The Financial Conduct Authority (FCA) has revealed millions of motorists are set for compensation after being ripped off by mis-sold car finance deals. Despite fewer agreements qualifying for payouts than first thought, the average compensation cheque will be bigger than predicted.
12.1 Million Motor Finance Deals Up for Redress
About 12.1 million car finance agreements will qualify for compensation, down from the original 14 million forecast. The FCA confirmed payments will begin rolling out this year. Though fewer deals made the cut, the average payout has jumped to £829 per customer – up from an initial £700 estimate.
Bill Hits £7.5 Billion as FCA Slashes Cost for Lenders
Overall, firms are expected to shell out around £7.5 billion to drivers – a drop from the £8.2 billion predicted during earlier consultations. The total cost to lenders has dipped from £11 billion down to £9.1 billion after the FCA tightened the scheme’s scope.
Who’s Eligible and Why?
- Deals struck between April 6, 2007, and November 1, 2024, are being examined.
- Loans where lenders paid commission to brokers could qualify.
- The FCA is running two separate schemes: one for agreements from 2007 to March 2014, another for 2014 to 2024.
The watchdog’s probe uncovered that brokers quietly hiked interest rates on car loans without telling customers. This allowed dealers to rake in secret commissions. These “discretionary commission arrangements” were banned in 2021 after being ruled unethical.
Legal Ruling Sets Redress in Motion
The Supreme Court’s landmark August 2025 ruling declared that hiding commission fees from buyers may be both unfair and illegal. Thousands of drivers unwittingly paid inflated interest rates, lining dealers’ pockets.
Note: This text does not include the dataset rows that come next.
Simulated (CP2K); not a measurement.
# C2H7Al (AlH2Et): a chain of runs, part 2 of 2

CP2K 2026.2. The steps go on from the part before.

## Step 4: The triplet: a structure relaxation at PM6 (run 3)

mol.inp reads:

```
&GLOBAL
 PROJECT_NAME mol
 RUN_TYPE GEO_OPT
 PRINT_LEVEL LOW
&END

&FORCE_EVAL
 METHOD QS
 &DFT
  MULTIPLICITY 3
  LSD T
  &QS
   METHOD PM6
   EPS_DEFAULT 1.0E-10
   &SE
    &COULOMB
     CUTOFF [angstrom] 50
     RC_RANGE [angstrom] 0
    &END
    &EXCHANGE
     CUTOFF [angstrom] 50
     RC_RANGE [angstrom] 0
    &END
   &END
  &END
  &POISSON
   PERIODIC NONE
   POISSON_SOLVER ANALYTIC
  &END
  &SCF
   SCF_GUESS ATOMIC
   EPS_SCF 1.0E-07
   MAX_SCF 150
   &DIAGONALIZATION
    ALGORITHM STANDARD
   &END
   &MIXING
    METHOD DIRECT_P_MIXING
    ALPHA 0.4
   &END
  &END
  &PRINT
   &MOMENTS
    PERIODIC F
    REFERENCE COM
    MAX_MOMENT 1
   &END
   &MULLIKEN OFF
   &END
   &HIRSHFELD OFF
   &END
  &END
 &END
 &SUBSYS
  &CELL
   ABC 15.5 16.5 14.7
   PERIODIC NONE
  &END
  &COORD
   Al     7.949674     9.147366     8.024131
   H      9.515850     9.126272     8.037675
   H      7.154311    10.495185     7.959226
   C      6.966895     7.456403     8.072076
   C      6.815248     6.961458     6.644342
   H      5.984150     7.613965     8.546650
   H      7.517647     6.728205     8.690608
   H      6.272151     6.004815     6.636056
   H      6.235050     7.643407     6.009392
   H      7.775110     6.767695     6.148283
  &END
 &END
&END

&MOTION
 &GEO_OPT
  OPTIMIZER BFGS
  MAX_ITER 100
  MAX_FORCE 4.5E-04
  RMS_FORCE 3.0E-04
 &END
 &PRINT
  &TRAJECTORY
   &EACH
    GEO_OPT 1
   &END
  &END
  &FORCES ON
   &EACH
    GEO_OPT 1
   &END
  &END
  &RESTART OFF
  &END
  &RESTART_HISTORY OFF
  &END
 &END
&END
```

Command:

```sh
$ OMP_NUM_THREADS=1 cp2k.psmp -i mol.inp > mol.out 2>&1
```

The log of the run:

Following over 1,000 responses from last year’s consultation, the FCA tweaked its plans before unveiling the final redress scheme.
“Individual payouts will vary depending on the loan size and commission involved,” the FCA said, warning some motorists could get much more or less than £829.
This crackdown marks one of the biggest consumer compensation efforts in recent UK finance history – finally holding the car finance industry to account for dodgy dealings.